SkarpSkarp

Chapter 18 of 26

High-Performing Network Architectures: VPC, Load Balancing, and CloudFront

Network bottlenecks can derail even the best compute and storage plans; design VPC layouts, load balancers, and CloudFront distributions that keep latency low and throughput high.

27 min readen

Big Picture: Networking and the Performance Efficiency Pillar

Why Networking Performance Matters

Even perfectly tuned EC2 and RDS can feel slow if packets take long, congested paths. Here you will design VPCs, load balancers, and CloudFront to keep latency low and throughput high.

Well-Architected Context

The AWS Well-Architected Framework defines six pillars: Operational excellence, Security, Reliability, Performance efficiency, Cost optimization, Sustainability. We focus on performance efficiency here.

Performance Efficiency in Networking

In networking, performance efficiency means short, direct paths, avoiding unnecessary hops, offloading work like TLS and caching, and using global infrastructure to get closer to users.

Exam-Relevant Skills

For the Solutions Architect – Associate exam, you must reason about subnets, route tables, ALB vs NLB, and when CloudFront actually reduces latency and transfer cost.

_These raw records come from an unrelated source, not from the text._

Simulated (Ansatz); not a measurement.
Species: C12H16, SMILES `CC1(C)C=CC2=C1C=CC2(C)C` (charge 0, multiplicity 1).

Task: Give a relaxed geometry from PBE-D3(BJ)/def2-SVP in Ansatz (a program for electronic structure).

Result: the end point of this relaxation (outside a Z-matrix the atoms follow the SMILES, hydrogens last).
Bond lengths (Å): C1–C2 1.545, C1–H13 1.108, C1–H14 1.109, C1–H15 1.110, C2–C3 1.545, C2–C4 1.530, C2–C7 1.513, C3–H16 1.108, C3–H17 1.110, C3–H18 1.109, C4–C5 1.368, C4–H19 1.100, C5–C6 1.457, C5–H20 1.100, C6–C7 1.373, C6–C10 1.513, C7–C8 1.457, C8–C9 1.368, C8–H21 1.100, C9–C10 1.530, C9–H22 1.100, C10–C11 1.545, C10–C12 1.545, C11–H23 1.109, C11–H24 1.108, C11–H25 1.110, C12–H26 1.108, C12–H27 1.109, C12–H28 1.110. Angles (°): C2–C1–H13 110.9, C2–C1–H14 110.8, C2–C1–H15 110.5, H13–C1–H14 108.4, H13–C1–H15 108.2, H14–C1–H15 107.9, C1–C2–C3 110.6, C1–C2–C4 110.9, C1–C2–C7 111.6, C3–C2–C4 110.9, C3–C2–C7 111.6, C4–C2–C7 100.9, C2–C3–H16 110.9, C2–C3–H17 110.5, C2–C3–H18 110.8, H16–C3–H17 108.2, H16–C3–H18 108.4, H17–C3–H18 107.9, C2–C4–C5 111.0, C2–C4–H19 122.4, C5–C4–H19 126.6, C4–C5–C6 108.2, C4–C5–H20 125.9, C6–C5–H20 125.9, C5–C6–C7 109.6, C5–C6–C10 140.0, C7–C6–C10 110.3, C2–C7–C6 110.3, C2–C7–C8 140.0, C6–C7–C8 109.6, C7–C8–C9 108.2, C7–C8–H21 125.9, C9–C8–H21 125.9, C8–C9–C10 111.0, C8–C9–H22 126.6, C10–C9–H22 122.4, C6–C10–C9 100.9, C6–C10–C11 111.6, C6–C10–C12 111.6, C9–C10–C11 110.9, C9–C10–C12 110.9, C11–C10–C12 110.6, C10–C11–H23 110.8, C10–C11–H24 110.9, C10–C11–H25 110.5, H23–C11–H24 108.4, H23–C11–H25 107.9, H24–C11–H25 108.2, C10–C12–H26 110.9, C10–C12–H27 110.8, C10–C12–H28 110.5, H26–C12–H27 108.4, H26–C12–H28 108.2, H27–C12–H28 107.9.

High-Performing VPC Design: Subnets, AZs, and Routing

VPC Building Blocks

A VPC is your isolated AWS network. Key parts: subnets per AZ, route tables, internet gateway for public access, NAT gateway for outbound-only internet from private subnets.

High-Performance Layout

Use at least two public subnets (for ALBs and NATs) and two private subnets (for app and DB) across AZs. This improves resilience and spreads traffic.

Routing for Performance

Use VPC endpoints to keep AWS service traffic on the AWS backbone. Deploy one NAT gateway per AZ and route each private subnet to its local NAT for better throughput.

Inter-VPC Traffic

Use VPC peering or AWS PrivateLink for inter-VPC connectivity instead of hairpinning via the internet, reducing latency and avoiding extra hops.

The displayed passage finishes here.